4.2. Manifold learning¶

Look for the bare necessities
The simple bare necessities
Forget about your worries and your strife
I mean the bare necessities
Old Mother Nature’s recipes
That bring the bare necessities of life

– Baloo’s song [The Jungle Book]

Manifold learning is an approach to nonlinear dimensionality reduction. Algorithms for this task are based on the idea that the dimensionality of many data sets is only artificially high.

4.2.1. Introduction¶

High-dimensional datasets can be very difficult to visualize. While data in two or three dimensions can be plotted to show the inherent structure of the data, equivalent high-dimensional plots are much less intuitive. To aid visualization of the structure of a dataset, the dimension must be reduced in some way.

The simplest way to accomplish this dimensionality reduction is by taking a random projection of the data. Though this allows some degree of visualization of the data structure, the randomness of the choice leaves much to be desired. In a random projection, it is likely that the more interesting structure within the data will be lost.

To address this concern, a number of supervised and unsupervised linear dimensionality reduction frameworks have been designed, such as Principal Component Analysis (PCA), Independent Component Analysis, Linear Discriminant Analysis, and others. These algorithms define specific rubrics to choose an “interesting” linear projection of the data. These methods can be powerful, but often miss important nonlinear structure in the data.

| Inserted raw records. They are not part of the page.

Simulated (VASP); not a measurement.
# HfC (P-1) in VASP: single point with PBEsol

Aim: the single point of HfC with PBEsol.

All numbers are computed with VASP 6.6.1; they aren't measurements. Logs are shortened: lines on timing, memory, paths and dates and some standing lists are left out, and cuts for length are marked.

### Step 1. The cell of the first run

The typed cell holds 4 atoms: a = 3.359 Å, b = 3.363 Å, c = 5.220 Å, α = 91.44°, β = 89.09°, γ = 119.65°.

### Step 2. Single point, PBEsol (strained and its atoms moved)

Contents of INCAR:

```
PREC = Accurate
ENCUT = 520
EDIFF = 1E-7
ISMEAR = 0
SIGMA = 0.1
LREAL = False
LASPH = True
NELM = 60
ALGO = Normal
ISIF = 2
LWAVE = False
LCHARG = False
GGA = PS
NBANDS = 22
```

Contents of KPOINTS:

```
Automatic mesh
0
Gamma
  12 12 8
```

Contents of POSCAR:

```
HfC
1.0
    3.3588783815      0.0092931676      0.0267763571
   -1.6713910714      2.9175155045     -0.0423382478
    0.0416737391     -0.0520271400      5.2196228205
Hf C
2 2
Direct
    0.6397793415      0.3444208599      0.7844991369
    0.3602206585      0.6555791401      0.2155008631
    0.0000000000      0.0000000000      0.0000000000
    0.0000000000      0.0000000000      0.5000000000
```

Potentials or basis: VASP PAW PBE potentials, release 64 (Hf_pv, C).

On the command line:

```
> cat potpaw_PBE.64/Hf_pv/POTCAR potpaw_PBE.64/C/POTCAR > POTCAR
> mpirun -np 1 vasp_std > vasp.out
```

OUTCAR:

Manifold Learning can be thought of as an attempt to generalize linear frameworks like PCA to be sensitive to nonlinear structure in data. Though supervised variants exist, the typical manifold learning problem is unsupervised: it learns the high-dimensional structure of the data from the data itself, without the use of predetermined classifications.

Examples:

See Manifold learning on handwritten digits: Locally Linear Embedding, Isomap... for an example of dimensionality reduction on handwritten digits.
See Comparison of Manifold Learning methods for an example of dimensionality reduction on a toy “S-curve” dataset.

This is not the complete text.